With this week's news that the supposedly Einstein-disproving breakthrough may have resulted from experimental error, is it time to join forces with those critics who thought the CERN scientists touted their research too soon? 

When the experiment first attracted wild headlines in September, Nima Arkani-Hamed, a particle theorist at Princeton, complained in an email to The New York Times, "There was no need for a press release or indeed even for a scientific paper, till much more work was done. They claim that they wanted the community to scrutinize their result -- well, they could have accomplished that by going around and giving talks about it." This week, University of Chicago physics chair Edward Blucher wondered whether that stance was vindicated, telling Reuters, "maybe they should have waited a few more months." 

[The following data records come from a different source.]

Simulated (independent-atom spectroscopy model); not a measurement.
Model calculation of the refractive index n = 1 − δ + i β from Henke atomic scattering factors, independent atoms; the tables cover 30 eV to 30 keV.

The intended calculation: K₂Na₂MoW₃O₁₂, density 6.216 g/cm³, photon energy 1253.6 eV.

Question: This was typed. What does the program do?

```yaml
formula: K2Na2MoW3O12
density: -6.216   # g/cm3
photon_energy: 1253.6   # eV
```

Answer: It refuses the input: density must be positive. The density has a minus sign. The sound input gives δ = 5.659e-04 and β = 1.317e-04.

Others though, while still expressing skepticism at the results last year, celebrated the heap of media attention it received. Jon Butterworth wrote in The Guardian:

[W]hat should the media have done, ignored it? Gratifyingly, people are interested in physics and this is a proper story. It may have been over-exposed and in some cases over-hyped, but this is a genuine scientific debate, going on now about an intriguing result. It is not a manufactured controversy. So long as people appreciate that, maybe seeing science done in public will become the new spectator sport.

Now that the sport actually has two sides -- the other represented by heaps of media reports declaring the research probably false—Butterworth's analogy still rings true. After the journal Science broke the news that a faulty wire may have caused the neutrino to look like it moved faster than it did, CERN director general Rolf Heuer went on the defensive in a Reuters report, sounding a whole lot like Butterworth. "Last September, the OPERA researchers said clearly the reading of the speed was an experimental result that had to be cross-checked," he said. "They have continued to check and check and check ... This is how science should be done."

Also, with headlines like The Daily Beast's "Scientists Didn't Break Speed of Light," this news cycle threatens to be just as overstated as the original one. David Wark, a physics professor at Rutherford, tells Reuters, "Just as it would have been unwise to jump to the conclusion that the initial results were the result of an anomaly, it would be unwise to make any assumptions now." As professor and ubiquitous popularizer of science Michio Kaku  wrote in The Wall Street Journal last year, "Unlike religion or politics, science is ultimately decided by experiments, done repeatedly in every form." Now that the media is following through on its initial hype by continuing to publicize the follow-up experiments, and the more responsible among them are continuing to preach caution that even new reports of error might be false, it feels like news organizations are doing the right thing by airing out the scientific process. Though skeptics like Kaku who doubted the results may have been proven right with this week's revelations, their promotion of the scientific process played out in the media also feels like a vindication of the researchers' decision to go public.